Posted by Chris Johnson on August 24th, 2012

Christopher Johnson is an RTC columnist. He can be reached @ChrisDJohnsonn.

As Arizona State muddled down the stretch to its second straight NCAA Tournament-free season, there were small signs that maybe (just maybe) the Sun Devils, in a reversal of the program’s stark two-year downward spiral, were trending upward. Sophomore center Jordan Bachynski saw his scoring and rebounding totals jump over the latter portion of conference play and the Sun Devils notched consecutive wins for the first time all season, including at home over in-state rival Arizona to knock the Wildcats off the at-large bubble cutline . The positive momentum dissipated quickly when three key contributors – sophomore guard Chanse Creekmur, power forward Kyle Cain, and leading scorer Trent Lockett – left the program for various reasons. Despite the personnel departures, there was reason to believe ASU could build upon Bachynski’s semi-improvement, work in six incoming players, unleash highly-touted prospect Jahii Carson at the point, and make some noise in an arguably top-heavy Pac-12. For coach Herb Sendek, who over the past two seasons has posted a lowly 22-40 record, anything less than an NIT appearance in 2012-13 is probably a firable outcome. Turning the Sun Devils around and saving his job after a quasi-exodus of scoring output and rotation minutes is an onerous proposition in and of itself. Sendek learned Thursday afternoon he will undergo his saving grace season without two familiar faces. Just a day after losing assistant Scott Pera to a similar position at Penn, Lamont Smith packed his bags and left to join Lorenzo Romar’s staff at Washington.

After losing two top assistants, the pressure has ratcheted up on Sendek’s hold on the head coaching job (Photo credit: Gus Ruelas/AP Photo).

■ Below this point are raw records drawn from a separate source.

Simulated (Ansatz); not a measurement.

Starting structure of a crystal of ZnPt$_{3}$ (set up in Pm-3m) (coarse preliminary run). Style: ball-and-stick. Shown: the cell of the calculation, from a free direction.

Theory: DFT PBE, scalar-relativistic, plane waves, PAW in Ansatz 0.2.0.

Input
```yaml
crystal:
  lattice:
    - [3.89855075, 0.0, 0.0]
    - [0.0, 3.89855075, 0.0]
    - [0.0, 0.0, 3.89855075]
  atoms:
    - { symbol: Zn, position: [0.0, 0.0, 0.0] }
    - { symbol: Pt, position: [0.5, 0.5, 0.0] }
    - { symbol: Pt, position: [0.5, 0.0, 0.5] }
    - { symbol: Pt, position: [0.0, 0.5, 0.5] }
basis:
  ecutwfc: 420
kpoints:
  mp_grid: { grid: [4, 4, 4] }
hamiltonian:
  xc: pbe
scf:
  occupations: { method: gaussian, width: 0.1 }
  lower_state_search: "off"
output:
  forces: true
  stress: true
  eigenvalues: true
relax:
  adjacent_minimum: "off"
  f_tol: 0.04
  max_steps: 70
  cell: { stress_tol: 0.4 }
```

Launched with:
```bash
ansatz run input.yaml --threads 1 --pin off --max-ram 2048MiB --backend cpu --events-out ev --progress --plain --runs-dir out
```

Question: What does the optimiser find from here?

Doug Haller of The Arizona Republic spoke with Sendek after Smith made his announcement.

Honestly, the timing isn’t ideal, but I think it creates a great opportunity for us. [...] It provides us with an opportunity to bring in two very talented members for our staff, so at the end of the day, I suspect it will be a win-win for everybody involved.

Putting a positive spin on these departures is a completely understandable approach: Sendek needs to show newly-promoted athletic director Steve Patterson he’s not going to simply buckle under the pressure of two poor seasons and a depleted coaching staff. The defections are tough to swallow, but Sendek clearly isn’t giving off any hints of displeasure or other negative reactions. Optimism aside, Sendek now finds himself in an extremely unfavorable position. On the eve of what is arguably a tenure-defining season, Sendek must produce respectable results out of a new-look roster with little in the way of sideline help to congeal the disparate parts. With two transfers, a pair of freshman and a now-eligible Carson expected to play significant minutes, Sendek has to find ways to work in the influx of new players and create a functional system around veteran mainstays like Bachynski and seniors Carrick Felix and Chris Colvin, all while providing signs of appreciable progression in an improved league.